Here is the relevant part of the input:

.c Wendy wendy
    OK, now you caught me, what do you want to do with me?
  .u %/lasso    You won't catch me like that.
  [

Here is the last part of the debugging output from yylex:

token: 262: DOTC/
token: 289: WORD/Wendy
token: 289: WORD/wendy
token: 292: TEXT/OK, now you caught me, what do you want to do with me?
token: 286: DOTU/
token: 274: PERCENT_SLASH/%/
token: 289: WORD/lasso
token: 292: TEXT/You won't catch me like that.
token: 269: LEFTBRACKET/

here's my error message: : line 124, columns 3-4: syntax error, unexpected LEFTBRACKET, expecting TEXT [

To help you understand the equations above, here is the relevant part of the description of the input syntax that I wrote the yacc code from.

// Character:
//      .c id charactername,[imagename,[animationname]]
//        description-text
//        .u    condition on the character being usable [optional]
//        .v    condition on the character being visible [optional]
//      [
//        (options)
//      ]
// Conditions:
//        %$[-]n        Must [not] have at least n dollars
//        %/[-]name     Must [not] have named thing
//        %t-nnn        At/before specified number of moves
//        %t+nnn        At/after specified number of moves
//        %@[-]name     named flag must [not] be set
// Condition-char: $, /, t, or @, as described above
//
// Condition:
//        % condition-char (identifier/int) ['/' text-if-fail ]
// description-text: Can be either on-line text or multi-line text
//      On-line text is the rest of the line

brackets mark optional non-terminals, but a bracket standing alone (represented by LEFTBRACKET and RIGHTBRACKET in the yacc) is an actual token, e.g. // [ // (options) // ] above.

What am I doing wrong?

2
Turn on YYDEBUG so you can see what state you're in when the error occurs. Best guess is its having problems finding the end of general-text which you don't show. - Chris Dodd

2 Answers

1
votes

To debug parsing problems in your grammar, you need to understand the shift/reduce machine that yacc/bison produces (described in the .output file produced with the -v option), and you need to look at the trail of states that the parser goes through to reach the problem you see.

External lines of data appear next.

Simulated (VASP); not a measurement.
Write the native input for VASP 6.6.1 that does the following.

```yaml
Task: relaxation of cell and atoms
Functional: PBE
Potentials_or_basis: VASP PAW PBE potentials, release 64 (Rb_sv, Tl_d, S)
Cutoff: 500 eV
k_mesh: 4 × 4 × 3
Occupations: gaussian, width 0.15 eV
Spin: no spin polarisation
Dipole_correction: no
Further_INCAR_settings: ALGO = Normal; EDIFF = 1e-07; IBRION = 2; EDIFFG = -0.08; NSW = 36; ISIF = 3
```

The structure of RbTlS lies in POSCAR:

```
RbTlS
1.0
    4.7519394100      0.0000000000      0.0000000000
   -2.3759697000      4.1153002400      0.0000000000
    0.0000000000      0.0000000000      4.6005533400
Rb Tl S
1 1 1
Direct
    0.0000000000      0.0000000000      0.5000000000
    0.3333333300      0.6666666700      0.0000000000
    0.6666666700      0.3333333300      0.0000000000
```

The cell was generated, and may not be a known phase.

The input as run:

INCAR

To enable debugging code in the parser (which can print the states and the shift and reduce actions as they occur), you need to compile with -DYYDEBUG or put #define YYDEBUG 1 in the top of your grammar file. The debugging code is controlled by the global variable yydebug -- set to non-zero to turn on the trace and zero to turn it off. I often use the following in main:

#ifdef YYDEBUG
    extern int yydebug;
    if (char *p = getenv("YYDEBUG"))
        yydebug = atoi(p);
#endif

Then you can include -DYYDEBUG in your compiler flags for debug builds and turn on the debugging code by something like setenv YYDEBUG 1 to set the envvar prior to running your program.

0
votes

I suppose your syntax error message was generated by bison. What is striking is that it claims to have found a LEFTBRACKET when it expects a [. Naively, you might expect it to be satisfied with the LEFTBRACKET it found, but of course bison knows nothing about LEFTBRACKET except its numeric value, which will be some integer larger than 256.

The only reason bison might expect [ is if your grammar includes the terminal '['. But since your scanner seems to return LEFTBRACKET when it sees a [, the parser will never see '['.